A little short on magic: Review of ‘Khwabnama’ by Akhtaruzzaman Elias, trs Arunava Sinha

With a vast scope, the book seems obscure at times but is redeemed by the translation

October 16, 2021 04:00 pm | Updated 04:00 pm IST

Arunava Sinha’s 64th published translation, Khwabnama ( Book of Dreams ), has much less to do with dreams than with the cold, hard truths of life. The original Bengali novel of the same name is considered to be the magnum opus of the famous Bangladeshi author, Akhtaruzzaman Elias (1943-1997).

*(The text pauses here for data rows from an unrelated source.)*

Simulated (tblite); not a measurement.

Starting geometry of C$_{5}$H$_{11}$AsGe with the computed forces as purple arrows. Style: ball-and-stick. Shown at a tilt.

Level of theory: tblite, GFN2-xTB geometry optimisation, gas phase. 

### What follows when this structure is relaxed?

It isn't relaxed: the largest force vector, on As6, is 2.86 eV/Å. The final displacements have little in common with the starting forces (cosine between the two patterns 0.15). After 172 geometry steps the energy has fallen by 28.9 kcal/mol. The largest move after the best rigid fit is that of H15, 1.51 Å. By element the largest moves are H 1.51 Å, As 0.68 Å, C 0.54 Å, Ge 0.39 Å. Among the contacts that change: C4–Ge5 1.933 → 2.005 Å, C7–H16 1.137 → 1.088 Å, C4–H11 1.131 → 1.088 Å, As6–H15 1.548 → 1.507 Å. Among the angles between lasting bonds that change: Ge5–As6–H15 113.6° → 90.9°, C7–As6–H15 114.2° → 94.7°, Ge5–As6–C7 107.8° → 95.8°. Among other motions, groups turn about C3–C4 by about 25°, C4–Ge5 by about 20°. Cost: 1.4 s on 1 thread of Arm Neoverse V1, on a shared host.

Khwabnama is a deeply political novel, presenting a series of vignettes from undivided Bengal/ India of the 1940s to Partition, Independence and after. The plot is woven around the Tebhaga peasant rebellion, in which sharecroppers demanded a larger share of the farm produce. Against this background, Elias unfolds the story of the fisherman-farmer Tamiz, whose life is one of crushing poverty, hunger and injustice. He embodies all that is painfully real among the underprivileged. Unlike those who seek to understand their fates through dreams, his way to know his fortune and change it is through labour, ambition, rebellion. Through Tamiz, the reader gets a taste of the various struggles of rural Bengal in the 40s — between landowners and jotedaars , jotedaars and sharecroppers, peasants and fishermen, Hindus and Muslims, communists and socialists, the religious and rationalists.

Running through this grimness is a thin thread of the magical. The ghosts of a long-dead sepoy called Munshi and a wandering fakir called Cherag Ali flit in and out of the plot, pulling readers into mystical spaces where fish turn to sheep, waterbodies form and unform whimsically, and music takes unlikely shapes. Tamiz’s father is a medium between the dead and the living, and Kulsum, his wife, has an uncanny ability to sniff out the deepest secrets. They lead us to Cherag Ali and his mysterious book of dream interpretation, the Khwabnama.

Between the real and the imagined, the living and the dead, the scope of the book is vast. However, it picks up pace only midway and the writing can seem tiresome at places, especially to non-Bangladeshi readers, who do not share an emotional connect with the country. Also, it never quite delivers on the magic realism front. Sinha’s translation, however, is a redeemer. For expat Bengalis distanced from their linguistic heritage, it offers an authentic reading experience, seamlessly incorporating not just the words but also the nuances of Bengali.

Khwabnama; Akhtaruzzaman Elias, trs Arunava Sinha, Penguin Hamish Hamilton, ₹699

The reviewer is a culture writer and an Interfaith Studies scholar.